It sounds like you're pointing out that people often overestimate the difficulty of passing the Turing Test. Is that what you mean to say?
Yes. I think the Turing Test is useful, but that there are too many quite distinct tests mapping to "Turing Test", and details matter. College students as volunteers will lead to markedly different results than a randomly iid drawn human from anywhere on Earth.
As is the case so often, many disagreements I've seen boil down to (usually unrecognized) definitional squabbles. Without clarification, the statement "A Turing Test is a reasonable test for intelligence" just isn't well defined enough. Which Turing Test? Reasonable in terms of optimality, in terms of feasability, or in what way? Intelligence in some LW "optimizing power above certain threshold" sense (if so, what threshold?), or some other notion?

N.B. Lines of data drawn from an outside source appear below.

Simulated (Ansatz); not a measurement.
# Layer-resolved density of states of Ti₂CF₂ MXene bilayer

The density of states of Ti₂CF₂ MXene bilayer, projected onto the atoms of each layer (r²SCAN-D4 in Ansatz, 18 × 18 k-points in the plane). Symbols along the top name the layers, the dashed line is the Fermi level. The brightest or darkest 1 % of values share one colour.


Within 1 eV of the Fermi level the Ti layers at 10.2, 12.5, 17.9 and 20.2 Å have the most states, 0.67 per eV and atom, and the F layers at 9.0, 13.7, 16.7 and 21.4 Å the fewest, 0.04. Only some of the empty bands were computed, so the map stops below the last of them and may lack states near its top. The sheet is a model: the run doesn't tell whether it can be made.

You thankfully narrowed it down to the specific Turing version I mentioned, but in truth I don't have only one concept of intelligence I find useful, in the sense of that I can see various concepts of intelligence being useful in different contexts. I pay no special homage to "intelligence1" over "intelligence2". Concerning this discussion:
I think that human-level intelligence - and the Turing Test is invariably centered on humans as the benchmark - shouldn't be defined by educated gifted people, but by an average. An "average human" Turing Test being passed is surely interesting, not least from a historical perspective. However, it's not clear whether such an algorithm would be powerful enough to foom, or to do that many theoretically interesting tasks. Many less privileged humans can't do that many interesting tasks better than machines, apart from recognizing tanks and cats on pictures.
So should we focus on a Turing Test tuned to an AGI on par with fooling the best researchers into believing it to be a fellow AI researcher? Maybe, although if we had a "winner", we'd probably know just by looking out the window, before we even set up the test (or we'd know by the AI looking in ...).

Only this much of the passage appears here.